Learning C: Bitten by Strings

TLDR: In C, string literals aren’t just pointers, aren’t just arrays, and they aren’t even necessarily strings.

The first thing anybody tells you before they try to teach you C is that it’s full of pitfalls, some more obvious than others. The first thing they will tell you when they try to teach you about strings in C is that “a string is just a null-terminated array of characters,” smoothing over the ways in which this is not the case. Fine, maybe I’m being unfair – the second thing they might tell you about strings is that in C they are particularly hairy for all sorts of other reasons. But nobody has the attention span to learn about all the reasons this is true in one sitting; much ink can be spilled before the word wchar_t is even mentioned, not that it matters in this case. The mistake outlined in this post is completely my fault, but also, I think, illustrative of an important way in which the received wisdom about various types in C being “just pointers” is wrong.

In the interest of broadening my knowledge of computers, I’ve been doing some self-directed learning about C. Here’s an issue that I ran into while trying to write a function involving strings. A minimal reproducible example might look something like the following function, which takes a string s as an input, replaces all instances of the character old in s with new and returns the number of characters replaced.

int replace(char *s, char old, char new)
{
    int n = 0;
    while (*s)
    {
        if (*s == old)
        {
            *s = new;
            n++;
        }  
        s++;
    }
    return n;
}

To my novice eye, this code looks like typical C. The function is intended to be used on a string, but, because of the rules of C’s type system, the caller of replace could – to potentially disastrous effect – pass any of the following as the s parameter:

A null pointer.
A string literal.
A variable naming a string literal.
A pointer to an array of chars.
A pointer to a char.
Probably other things too.

Of course, every function in C rests on unstated assumptions that many newer languages would require the programmer to explicitly guard against. When writing the functions, here are the assumptions I was aware of making:

s is a valid null-terminated string.
The text of s is representable by a single-byte character set encoding.
new is not \0.
s is not accessed by any other threads for the duration of the function.

If these three assumptions hold, I thought, everything should be fine.

int main(void)
{
    char *str = "some string";
    int n = replace(str, 's', 'S');
    printf("%d chars replaced in: %s\n", n, str);
}

Of course, everything was not fine.

AddressSanitizer:DEADLYSIGNAL
=================================================================
==19249==ERROR: AddressSanitizer: SEGV on unknown address 0x0000004020e0 (pc 0x0000004017dd bp 0x7fff1ee1e2a0 sp 0x7fff1ee1e1f0 T0)
==19249==The signal is caused by a WRITE memory access.
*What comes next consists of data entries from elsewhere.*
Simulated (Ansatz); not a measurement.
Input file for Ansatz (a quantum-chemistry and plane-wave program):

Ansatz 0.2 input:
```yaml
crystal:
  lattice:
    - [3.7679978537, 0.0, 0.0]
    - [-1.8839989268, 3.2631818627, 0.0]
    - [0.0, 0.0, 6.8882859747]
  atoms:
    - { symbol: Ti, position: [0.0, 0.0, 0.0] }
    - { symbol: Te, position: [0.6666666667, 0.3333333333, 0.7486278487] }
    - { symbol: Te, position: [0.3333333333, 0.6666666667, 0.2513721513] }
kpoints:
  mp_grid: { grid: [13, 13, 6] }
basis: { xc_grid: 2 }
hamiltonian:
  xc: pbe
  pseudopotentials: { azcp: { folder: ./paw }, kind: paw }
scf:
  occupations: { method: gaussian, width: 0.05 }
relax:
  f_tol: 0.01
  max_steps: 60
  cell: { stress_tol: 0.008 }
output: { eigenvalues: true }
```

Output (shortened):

Anybody better at C than me will probably have noticed instantly that the function replace should not be used on string literals (or variables naming string literals) at all. Indeed, the only valid inputs for the s parameter are null-terminated char arrays that are not string literals. This is true despite the fact that such an array decays to a pointer that is indistinguishable by the callee from a pointer to a string literal.

To quote K&R, “Whether identical string literals are distinct is implementation-defined, and the behavior of a program that attempts to alter a string literal is undefined.” In all fairness to myself, the sentence immediately preceding that one is: “A string has type array of characters and storage class static … and is initialized with the given characters.” 🤪

The reason I point out that sentence is that the fix to the problem in my program is to explicitly declare the variable str as an array, rather than a char *. Even declaring str as an array of characters without the storage class static is enough to avoid the segfault. Clearly, I’ve missed something about the differences between a string and a string literal - concepts that are indistinct in the languages I’ve learned so far.

    /* this works */
    static char str1[] = "some string";
    replace(str1, 's', 'S');
    /* this works too */
    char str0[] = "some string";
    replace(str0, 's', 'S');

It turns out that strings and string literals in C are two subtly different concepts. Per the C23 spec, “A string is a contiguous sequence of characters terminated by and including the first null character.” Meanwhile, the spec defines a character string literal as “a sequence of zero or more multibyte characters enclosed in double-quotes.” In an easy-to-miss footnote, it clarifies: “A string literal may not be a string (see 7.1.1), because a null character can be embedded in it by a \0 escape sequence.”

A string literal, it would seem, is a data type that sits awkwardly between C source code and the compiler’s output. During compilation, the compiler takes a string literal from the source code, appends a null byte to it, and stores it somewhere in the output. To save memory, two or more equivalent string literals from the source code may be combined into a single object in the output. The string literal object is stored as an array, but its semantics differ from arrays that are declared by other means. In particular, writing to an array that is also a string literal is undefined behavior.

To muddy the waters further, a char array can be initialized to the value of a string literal without itself being a string literal.

    char str_0[] = "some string";
    char *str_1 = "some string";

In the foregoing example, str_0 is the name for an array initialized to the value of a string literal (i.e. “some string”). The value of str_0 is defined only when it comes into scope. That is, the string literal “some string” is likely stored as a distinct object and its representation in memory is copied to str_0 each time str_0 is initialized. str_1 is the name for a pointer to the first character of the instantiation of the string literal “some string”. Both str_0 and str_1 are technically strings. Modifying the data named by str_0 is fine. Modifying the data pointed to by the pointer named by str_1 is undefined behavior. All of this information is invisible from the perspective of any function that operates on either str_0 or str_1. That’s a little frightening to me.

One last thing… it occurs to me now, only after writing all this, that I might avoid this very problem in the future if I make sure to declare all strings that I definitely do not want to modify as const char * and declare all other strings as char arrays. That way, if I pass the -Werror=discarded-qualifiers flag to GCC, I’ll at least get a compilation error. Sigh. I’ll chalk this up as a lesson (hopefully) learned the hard way.